I see no errors in the netstat -s output. The content for the website is served from the Netwok Appliance (Netapp). Netapp claims that disk read is faster than reading local disk. We have couple of other big websites and we wont have any problems.
We were servering the same content on D200 HP-UX 10.20 with apache 1.3.9, 512MB memory. We did not had these load increase on the old server. Now that we migrated the website to new server with latest Apache and we facing this problem.
we get 1.5 million hits per day on this website.
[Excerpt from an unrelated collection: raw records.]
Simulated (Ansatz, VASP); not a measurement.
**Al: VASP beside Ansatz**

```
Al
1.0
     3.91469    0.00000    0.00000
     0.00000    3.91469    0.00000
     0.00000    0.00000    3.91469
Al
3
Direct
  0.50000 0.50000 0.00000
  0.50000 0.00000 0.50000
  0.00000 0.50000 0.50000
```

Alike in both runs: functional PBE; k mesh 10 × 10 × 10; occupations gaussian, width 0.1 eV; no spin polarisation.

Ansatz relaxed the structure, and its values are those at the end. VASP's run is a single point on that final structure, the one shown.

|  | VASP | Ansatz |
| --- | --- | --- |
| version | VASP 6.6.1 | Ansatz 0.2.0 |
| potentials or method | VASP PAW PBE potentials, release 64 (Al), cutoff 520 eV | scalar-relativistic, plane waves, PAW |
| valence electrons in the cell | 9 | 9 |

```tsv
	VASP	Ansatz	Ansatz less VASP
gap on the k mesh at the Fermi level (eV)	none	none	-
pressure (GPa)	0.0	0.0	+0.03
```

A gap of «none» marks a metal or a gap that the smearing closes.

Thanks for the quick response.

Be Teachable

Mark Greene_1 · ‎07-17-2002

The number of duplicate packets in the tcp section *could* indicate a network issue; however, given this number is so low:

ip:
823073 fragments received

compared to the 55 million total packets, I'd say that you most likely don't have a network issue, and the tcp numbers point to some sort of bottleneck in the system, leading to a delayed response. This in turn generates a bunch of ack reuests from the clients to see if the system is still there, which adds to the perceived slowness.

Do you have a server-side application running that may be single-threading all of the httpd sessions through a lock or config file or some sort?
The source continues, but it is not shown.